I can’t ever be part of jumblr, almost exclusively because it is really so very Orthodox-centric. Observant Conservative at a stretch, but the perspective of Jews doing Jewish things within very narrow confines of traditions... Anyway, it’s often quite alienating. Which is fine, it doesn’t have to be for everyone, but it’s funny that it’s ‘jumblr’ despite typically passing over vast swathes of the Jewish population.
Anyway, no, you can’t appropriate aspects of your own religion/culture/heritage. There’s no aspect of Judaism that belongs solely to one or another group of Jews; that’s not how being part of a tribe works. There’s a ton of Jewish Stuff that looks different based on which movement a given Jew is part of -- and it’s not any less Jewish when it’s done in a Reform or atheist or interfaith-upbringing or etc. context. There’s no ‘standard’ application for Jewish practice, because that would require a ‘standard’ Jew.
In my congregation, you’ll see a decent number of unmarried and/or non-Orthodox women/non-men wearing tichels or other head coverings; it’s also currently mostly women rabbis (3 of 4); services feature tons of women/non-men with yarmulkes (me, for instance), tallit, etc.; we’re pretty much all queer. We tend heavily towards Reform and Reconstructionist, but we have everyone (the whole thing with being a home for all queer Jews), and we’re unaffiliated.

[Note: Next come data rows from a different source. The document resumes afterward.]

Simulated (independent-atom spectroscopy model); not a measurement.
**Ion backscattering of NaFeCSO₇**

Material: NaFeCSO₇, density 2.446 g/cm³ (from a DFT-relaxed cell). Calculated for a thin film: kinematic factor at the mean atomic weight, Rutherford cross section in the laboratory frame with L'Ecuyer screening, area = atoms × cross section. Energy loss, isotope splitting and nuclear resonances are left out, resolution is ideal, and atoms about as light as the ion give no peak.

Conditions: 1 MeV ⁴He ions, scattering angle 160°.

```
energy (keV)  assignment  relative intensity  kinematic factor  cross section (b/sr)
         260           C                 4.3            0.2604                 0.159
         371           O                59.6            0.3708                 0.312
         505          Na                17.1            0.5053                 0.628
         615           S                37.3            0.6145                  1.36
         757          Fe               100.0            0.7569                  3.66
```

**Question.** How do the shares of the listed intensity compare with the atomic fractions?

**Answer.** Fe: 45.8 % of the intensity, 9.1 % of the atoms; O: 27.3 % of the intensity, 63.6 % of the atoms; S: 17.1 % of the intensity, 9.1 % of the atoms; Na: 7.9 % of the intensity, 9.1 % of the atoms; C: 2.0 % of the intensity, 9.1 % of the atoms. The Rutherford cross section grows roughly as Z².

Something that might be ‘transgressive’ in one setting can be very much the norm (literally or conceptually) in another. And all our observances are real, and really Jewish, even if they would not be done in another Jewish community. What happened to acknowledging that there are as many forms of Jewishness -- and that includes Jewish observance/practice! -- as there are Jews?